Using Github Codespaces for Embedded Development

Managing an embedded development environment can be pretty painful and error-prone, from properly checking out the codebase and all its dependencies, to making sure the correct (and often pretty big!) toolchains are setup and used, to having the developers’ IDE use the right set of extensions and plugins.

When you start thinking of containers as a technology that can be used not only for runtime (ex. for packaging microservices) but also at development time, it becomes possible to easily describe the entirety of the required development environment for a particular project. Make this description part of your source code repository and you end up with a versioned, fully reproducible, dev environment! Hey, using a cloud-based IDE surely you should even be able to code straight from your web browser, right?

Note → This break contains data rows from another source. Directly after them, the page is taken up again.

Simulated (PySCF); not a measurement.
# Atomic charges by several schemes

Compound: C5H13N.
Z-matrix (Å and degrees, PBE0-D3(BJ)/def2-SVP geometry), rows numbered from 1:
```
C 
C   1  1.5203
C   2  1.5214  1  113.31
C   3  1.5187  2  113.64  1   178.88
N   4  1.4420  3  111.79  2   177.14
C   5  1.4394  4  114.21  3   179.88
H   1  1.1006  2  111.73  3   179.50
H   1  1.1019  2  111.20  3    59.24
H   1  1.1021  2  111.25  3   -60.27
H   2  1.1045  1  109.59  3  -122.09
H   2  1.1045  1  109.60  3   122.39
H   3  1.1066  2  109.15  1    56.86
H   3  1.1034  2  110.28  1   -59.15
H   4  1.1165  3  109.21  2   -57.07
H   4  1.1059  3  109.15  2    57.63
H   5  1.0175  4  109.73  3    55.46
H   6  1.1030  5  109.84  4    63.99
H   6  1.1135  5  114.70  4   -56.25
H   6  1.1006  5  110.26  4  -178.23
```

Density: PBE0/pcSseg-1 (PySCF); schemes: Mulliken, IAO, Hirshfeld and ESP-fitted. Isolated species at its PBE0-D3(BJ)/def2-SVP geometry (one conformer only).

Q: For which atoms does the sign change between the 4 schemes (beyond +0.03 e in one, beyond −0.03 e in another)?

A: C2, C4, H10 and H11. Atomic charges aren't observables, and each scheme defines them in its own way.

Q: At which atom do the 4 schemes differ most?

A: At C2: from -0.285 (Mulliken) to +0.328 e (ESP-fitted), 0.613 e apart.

I recently gave GitHub Codespaces a try to get a sense of the benefits of the approach. Spoiler alert: there is already a lot that can be done (debugging embedded code from your web browser anyone?), so I am really excited to see what’s ahead of us in terms of making embedded development even more seamless.

I highly encourage you to give Codespaces a try and see for yourself what you think might be missing in the picture. I would love to hear about it!

A good way for you to get started if you have STM32L4 developer kit handy would be to go with the Azure RTOS getting started example, like I did in the video. Don’t forget to check the debugging instructions—they complement what you see in the video nicely.